I'd hide from velociraptors, too!

 
 
 
321steve - realistically thinkin or Duu
Sophomore Participates
1.1  321steve - realistically thinkin or Duu   replied to  Bob Nelson @1    8 years ago
I'd hide from velociraptors, too!

LOL Yep it's not like rocket science. RUN... HIDE ...  stay hidden.....

 
 
 
Perrie Halpern R.A.
Professor Expert
2  Perrie Halpern R.A.    8 years ago

Even back in the day, when I studied anthropology, this was a theory. Proving it, was a whole different story. Really cool findings. Thanks for the info Bob. 

 
 
 
Bob Nelson
Professor Guide
2.1  seeder  Bob Nelson  replied to  Perrie Halpern R.A. @2    8 years ago

The source,  smithsonianmag.com , is a treasure trove. I'll try to seed from it more frequently.

 
 
 
TᵢG
Professor Principal
3  TᵢG    8 years ago

It is fascinating what must have taken place before recorded history.   Human beings have been on this planet a mere 200,000 years (being generous).   Given an age of the Earth of 4.5 billion years, 22,500 of our little 200,000 year durations took place before we started ours.   We are on the tip of the tail - super late comers to the game.   And if we consider that we have recorded history for at best 20,000 years  the planet experienced 225,000 of our 20,000 year durations before we got the baton.

Feel insignificant yet?  :)

 
 
 
Perrie Halpern R.A.
Professor Expert
3.1  Perrie Halpern R.A.  replied to  TᵢG @3    8 years ago
Feel insignificant yet?

Always, in the scope of things. Whether we are talking about mankind's small time on this planet, or the fact that this planet is like a grain of sand in this expansive universe. 

There are times when all the world's asleep,
The questions run too deep
For such a simple man.

 
 
 
Rex Block
Freshman Silent
4  Rex Block    8 years ago

Yep....life evolved rather early on back in the day with the emergence of the stromatolites.

.

And these forms are still with us today.

Our ancestors were little four legged creatures like shrews or rats! Richard Dawkins lays it all out in

"The Ancestor's Tale"

Most amazing of all, many species of dinosaur looked a lot like our present day chickens, having evolved from some small dino's that survived the extinction event.

Here in Colorado, not far from downtown Denver, on a hogback called Dinosaur Ridge, there are dinosaur bones in the Morrison Formation on the west side of the ridge, and dinosaur tracks, ripple marks, and other trace fossils in the Dakota Group of formations on the east side. These formations tilt steeply upward toward the West. Not far away, at the famous Red Rocks theater, the 300 Million year old Fountain Formation also angles steeply upward and rests upon the 1,700,000 year old Precambrian Idaho Spring Formation....a very large time gap or "unconformity"
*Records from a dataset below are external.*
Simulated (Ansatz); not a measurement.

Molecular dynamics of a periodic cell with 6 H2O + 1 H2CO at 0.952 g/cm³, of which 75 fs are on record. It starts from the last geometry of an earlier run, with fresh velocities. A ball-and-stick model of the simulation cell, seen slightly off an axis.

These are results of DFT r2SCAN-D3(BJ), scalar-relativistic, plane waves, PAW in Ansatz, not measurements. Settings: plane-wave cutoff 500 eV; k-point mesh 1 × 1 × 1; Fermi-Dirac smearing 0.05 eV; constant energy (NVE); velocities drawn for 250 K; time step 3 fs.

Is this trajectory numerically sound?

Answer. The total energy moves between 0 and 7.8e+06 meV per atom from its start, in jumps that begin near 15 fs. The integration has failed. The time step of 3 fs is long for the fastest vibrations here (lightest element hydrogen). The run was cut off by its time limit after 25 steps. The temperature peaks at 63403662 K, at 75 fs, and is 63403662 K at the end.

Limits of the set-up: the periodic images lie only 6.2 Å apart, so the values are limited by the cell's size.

A few miles North, a short distance from the Colorado School of Mines, is "Triceratops Trail" that was a former clay pit that abuts the "Fossil Trace" golf course. Here are footprints of the coolest of dinosaurs, Triceratops, other fossils of which have also been found around metro Denver, one just recently in the Thornton area. At the bottom of the pit, on the vertically standing Laramie Formation, is the unmistakable trace fossil of a palm frond, and nearby are some impressions of what the experts say are raindrops. It's fun to think of a long ago thunderstorm blowing down the palm frond, back when what is Colorado was much closer to the Equator.

Life was stubborn...once it appeared a series of extinction events failed to stamp it out...and here we are, talking about it.